6. Speed and Timing is Key
With the introduction of any new offerings, speed and timing are crucial. For instance, Facebook overtook Myspace to become the largest and most dominant player in the social networking market as it was introduced just when the market was ready, with the rising broadband availability and the adoption of the Internet. Understanding the conditions to enter and win in the market will be crucial to how companies thrive in a fast-changing business environment.

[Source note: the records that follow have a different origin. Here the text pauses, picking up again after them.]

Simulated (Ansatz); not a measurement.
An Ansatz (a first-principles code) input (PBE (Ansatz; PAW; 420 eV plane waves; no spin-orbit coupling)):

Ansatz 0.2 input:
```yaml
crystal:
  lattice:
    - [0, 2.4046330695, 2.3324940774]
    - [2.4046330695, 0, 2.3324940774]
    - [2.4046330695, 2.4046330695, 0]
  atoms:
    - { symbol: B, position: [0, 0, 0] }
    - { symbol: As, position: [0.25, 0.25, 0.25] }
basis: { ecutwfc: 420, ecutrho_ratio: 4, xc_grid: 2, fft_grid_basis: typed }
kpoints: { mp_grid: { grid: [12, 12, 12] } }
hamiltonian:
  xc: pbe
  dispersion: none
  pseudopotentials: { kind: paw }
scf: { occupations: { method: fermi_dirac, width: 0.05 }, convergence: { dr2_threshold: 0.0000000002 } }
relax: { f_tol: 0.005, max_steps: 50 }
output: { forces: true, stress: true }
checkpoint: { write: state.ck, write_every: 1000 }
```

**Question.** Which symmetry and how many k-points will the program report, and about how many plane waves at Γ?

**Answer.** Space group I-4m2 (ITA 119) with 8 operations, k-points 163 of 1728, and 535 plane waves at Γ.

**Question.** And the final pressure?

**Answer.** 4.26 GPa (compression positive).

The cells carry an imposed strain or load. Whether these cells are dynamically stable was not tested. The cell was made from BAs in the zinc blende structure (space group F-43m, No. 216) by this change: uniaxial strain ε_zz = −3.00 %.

7. Business Model Disruption
The rise of new technologies and new transformative innovations invariably impacts the way we conduct and remain profitable as businesses. To keep up with change, businesses must start considering how to use these new technologies and transformative innovations to their advantage. While it is tempting to use what’s “tried-and-true”, business models that remove inefficiencies while providing robust value will win. An example is how pay-per-use models for Software-as-a-service platforms are changing how customers buy and grow with enterprise software tools.
8. Gig economy
The boom of the gig economy, such as
Fiverr and Upwork allows organisations and freelancers to connect with each other at any part of the world. The gig economy brings about benefits such as specialised skills at cost-effective rates, while giving gig economy workers unparalleled freedom. The evolving nature of work demands that organisations open their minds to new ways of managing and engaging their workforce, which will likely look very different from 9-to-5 corporate offices of the past.
9. Realtime not Batch
The demand for real-time situational awareness means information and feedback must be served real-time, instead of delayed reporting. Consumers today are accustomed to up-to-date, on-demand, real-time updates, which they experience with same-day, 2-hour delivery services. Similarly, businesses have deployed sophisticated IoT and AI solutions to provide real-time insights into operational performance. Businesses that deliver instancy will stay ahead of the competition for years to come.
10. Human-machine Interface Design
Interface designs that focus on enhancing the quality of a user’s experience are key to enabling organisations to operate more smoothly and easily. It’s a paradox, but as we become more technologically advanced, it makes it all the more important to optimise human interactions – it’s a part of the technology revolution that gets missed so very often. It is vital that business leaders consider how they can humanise their digital transformation efforts as they race to remain ahead.
One of the biggest shifts in the past decade is the dethroning of oil and gas giants in the public markets. Today, tech giants rule the markets. The dominance of technology is likely to last for the foreseeable future. As the world moves from from an oil-based economy to a data-driven one, business leaders must learn to leverage and incorporate the use data in their organisation’s offerings. These emerging trends are by no means exhaustive, but they represent fundamental and seismic shifts in the way we operate in the world of the future. Business leaders need to ask themselves if they are doing enough to recognise these seismic shifts, and if they are preparing their organisations to be future ready.